Usually at such a solemn event, it is incumbent upon us to enlist the very best. Of course, we would have the best military band to provide the pomp. And the best soldiers to provide the best honor guard.
We would also have the very best Queen of Soul to sing “My Country ’Tis of Thee”. The best evangelical preacher to give the invocation. The best classical musicians to perform a specially-commission piece, written by the best classical composer of our day.
And, in this case, the best ... poet. Perhaps she can call upon the poetry gods ... to inspire her to give a recitation ... of the best ... poetry ... that this great nation ... has to offer.
In case you missed it, Dr. Elizabeth Alexander was the best, uh, poet, that Barack Obama could find.
In deference to copyright laws, I won’t publish her work here. You can read it here.
I think I can call upon the “fair use” clause to give you this sample, the first few lines of “Praise Song for the Day”:
Each day we go about our business,
walking past each other, catching each other’s
eyes or not, about to speak or speaking.
It goes downhill rapidly from there.
I don’t doubt Dr. Alexander’s credentials. After all, she has three college degrees (just like me). A work of hers was a finalist for the 2005 Pulitzer Prize (okay, she has one up on me in that category).
She is a former journalist for the Washington Post and currently is a professor of English literature, African-American literature, and gender studies at Yale University. Impressive credentials.
Her brother, Mark, was an adviser to the Obama presidential campaign and a member of his transition team.
Well, that explains a lot.
In an interview with the New York Times, she downplayed the role that her inner-circle connections with the Obamanistas played in her selection for this honor. “[E]very choice he’s made is ... based on what he perceives as excellence,” she says.

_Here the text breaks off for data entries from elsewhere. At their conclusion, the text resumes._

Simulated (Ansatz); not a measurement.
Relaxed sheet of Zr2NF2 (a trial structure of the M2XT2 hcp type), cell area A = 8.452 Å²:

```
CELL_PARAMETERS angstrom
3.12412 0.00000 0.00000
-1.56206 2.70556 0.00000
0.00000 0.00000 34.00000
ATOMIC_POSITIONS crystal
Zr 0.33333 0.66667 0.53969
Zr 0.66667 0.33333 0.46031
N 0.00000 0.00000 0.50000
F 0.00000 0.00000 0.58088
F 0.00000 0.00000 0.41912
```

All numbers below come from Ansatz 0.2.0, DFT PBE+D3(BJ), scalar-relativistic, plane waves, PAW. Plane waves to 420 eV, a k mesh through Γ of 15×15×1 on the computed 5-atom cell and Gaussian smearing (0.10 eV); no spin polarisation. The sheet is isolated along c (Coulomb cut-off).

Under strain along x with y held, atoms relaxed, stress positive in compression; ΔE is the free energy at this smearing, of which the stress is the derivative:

Here’s another example of what Dr. Alexander believes that Obama “perceives as excellence” as she tries to paint a verbal picture of a slice of life in America:
Someone is stitching up a hem, darning
a hole in a uniform, patching a tire,
repairing the things in need of repair.
Uh-huh.
Writing the things that need to be written. Saying the things that need to be said. Driving to the places that need to be driven to. Doing the things that need to be done.
Not a plethora of substance here.
In 1961, John Kennedy called upon Robert Frost to speak at his inauguration. Frost responded by writing “Dedication”. But in the glare of the white snow on a sunny day, the 86-year-old poet could not read his own commissioned work. Instead, he recited “The Gift Outright” from memory.
Frost later presented his handwritten version of “Dedication” to the President, who had it framed and hung on the Oval Office wall. That copy is now in the John F. Kennedy Presidential Library & Museum in Boston.
The poem Frost wrote for the occasion was a stirring tribute to the history of a great nation, including the following verse:
Now came on a new order of the ages
That in the Latin of our founding sages
(Is it not written on the dollar bill
We carry in our purse and pocket still?)
God nodded his approval of as good.
So much those heroes knew and understood.
Frost’s go-to poem when he couldn’t read his manuscript was no less majestic, a reminder of our colonial roots and our Manifest Destiny:
The land was ours before we were the land’s.
She was our land more than a hundred years
Before we were her people. She was ours
In Massachusetts, in Virginia,
But we were England’s, Still colonials,
Possessing what we still were unpossessed by,
Possessed by what we now no more possessed.
Forty-eight years later, Barack Obama asked a friend of his to write her best poetry as a gift to the nation. Dr. Alexander came up with this:
We cross dirt roads and highways that mark
the will of some one and then others, who said
I need to see what’s on the other side.
The President has four years to search for our country’s second best poet. Let’s hope he doesn’t get a chance to reveal his choice to the nation.